Michèle Anne De Mey
The house was always filled with music. Thierry and Michèle-Anne’s father worked as a representative for a record company.
Michèle Anne caught the dance bug while taking part in the festive activities put on in the school’s parish: singing in choirs, folk dancing, majorettes, etc.
These kind of activities call for huge enthusiasm and generosity: they teach amateur performers how to share and put others first when, thoroughly absorbed, they instinctively take pleasure in pleasing their indulgent spectators.
Michèle Anne’s parents, of modest means, did what they could for their talented daughter by enrolling her in an inexpensive dance class, run by Annie Flore, where she learned the basics of ballet, modern dance and tap. It was here, at the age of thirteen, that she became lifelong friends with Anne Teresa de Keersmaeker, who was also her classmate at the Lilian Lambert School and with whom she was to share, two years later, the experience of studying at the Mudra dance school, which her brother, Thierry, had attended three years earlier.
Keen to break down barriers, Maurice Béjart had decided to turn his young dancers into well-rounded artists: dancers, actors, singers, etc. This gave rise to the new contemporary idea of the performer who can do everything, including create.
Fernand Schirren, rhythm professor, and Alfons Goris, professor of dramatic acting, were the tutors who oversaw this training. Michèle-Anne De Mey and Anne Teresa de Keersmaeker appeared in their first show together at this school: La Lettre, which was followed by many other collaborations, choreographed by the latter (Fase, Rosas, etc.) or the former (Ballatan, Face à face, etc.).
Both of them feel they complement each other: Anne Teresa is more interested in the structure of the musical composition, Michèle-Anne in the drama and the story, the former is more headstrong, the latter more contemplative.
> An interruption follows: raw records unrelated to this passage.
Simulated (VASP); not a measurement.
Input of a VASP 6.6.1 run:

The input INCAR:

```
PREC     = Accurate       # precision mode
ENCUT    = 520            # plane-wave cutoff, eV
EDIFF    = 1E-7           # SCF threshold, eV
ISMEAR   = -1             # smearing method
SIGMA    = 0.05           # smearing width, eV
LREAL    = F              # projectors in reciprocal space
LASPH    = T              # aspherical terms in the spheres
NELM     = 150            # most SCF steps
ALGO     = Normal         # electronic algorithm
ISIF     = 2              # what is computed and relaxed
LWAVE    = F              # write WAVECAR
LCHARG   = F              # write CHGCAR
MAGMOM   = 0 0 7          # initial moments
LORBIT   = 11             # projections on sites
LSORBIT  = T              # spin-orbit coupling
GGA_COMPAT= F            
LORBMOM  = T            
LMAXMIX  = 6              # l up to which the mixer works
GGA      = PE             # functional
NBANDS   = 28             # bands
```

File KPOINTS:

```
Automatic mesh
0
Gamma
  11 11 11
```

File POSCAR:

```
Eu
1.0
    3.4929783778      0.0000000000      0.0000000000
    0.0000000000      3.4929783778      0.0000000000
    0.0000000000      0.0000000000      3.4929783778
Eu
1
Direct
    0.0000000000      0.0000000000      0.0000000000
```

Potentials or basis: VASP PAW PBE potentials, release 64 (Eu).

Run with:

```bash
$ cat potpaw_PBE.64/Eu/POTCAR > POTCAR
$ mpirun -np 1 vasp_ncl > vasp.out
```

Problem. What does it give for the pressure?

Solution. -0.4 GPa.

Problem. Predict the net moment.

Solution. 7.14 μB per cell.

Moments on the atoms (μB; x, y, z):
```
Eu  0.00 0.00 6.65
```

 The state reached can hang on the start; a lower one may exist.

The two women, one Flemish, one French-speaking, dreamed of a unique utopia, a shared theatre company governed by a principle of alternation.
These two communities caused them to part ways.
Then came the offer from the Théâtre Varia: the triumvir Sireuil/Dezoteux/Delval invited her to sit alongside them on the artistic board and develop her productions there for four years, with a research and rehearsal space, the Studio Saint-Josse. This led to the ambivalent essay in joint management at Charleroi Danses: five years of successful and interesting experiments, followed by six nightmare years of misery, which she prefers not to discuss.
A new life began in 2011 with a studio which aimed to combine dance (Michèle Anne), theatre (Transquinquennal) and film (Jaco Van Dormael). Daniel Cordova gave them carte blanche at Manège.mons: the result of this was first Kiss and Cry, then Cold Blood (2015) and the forthcoming Amor, but the main outcome was the formation of an interdisciplinary collective alternating periods when “everyone gets involved in everything”—including scenographers, video makers and lighting designers—with periods when everyone refocuses on their own speciality. Everyone again works together on the whole production when it comes to the home straight.
The general consensus is that this process has resulted in the invention of a new language. This includes “nano-dance”—the live, magnified projection of the tiny movements of certain parts of the body, like the fingers—and involves, in particular, an innovative, intensely complementary interaction between film techniques and the presence of the live performer on stage.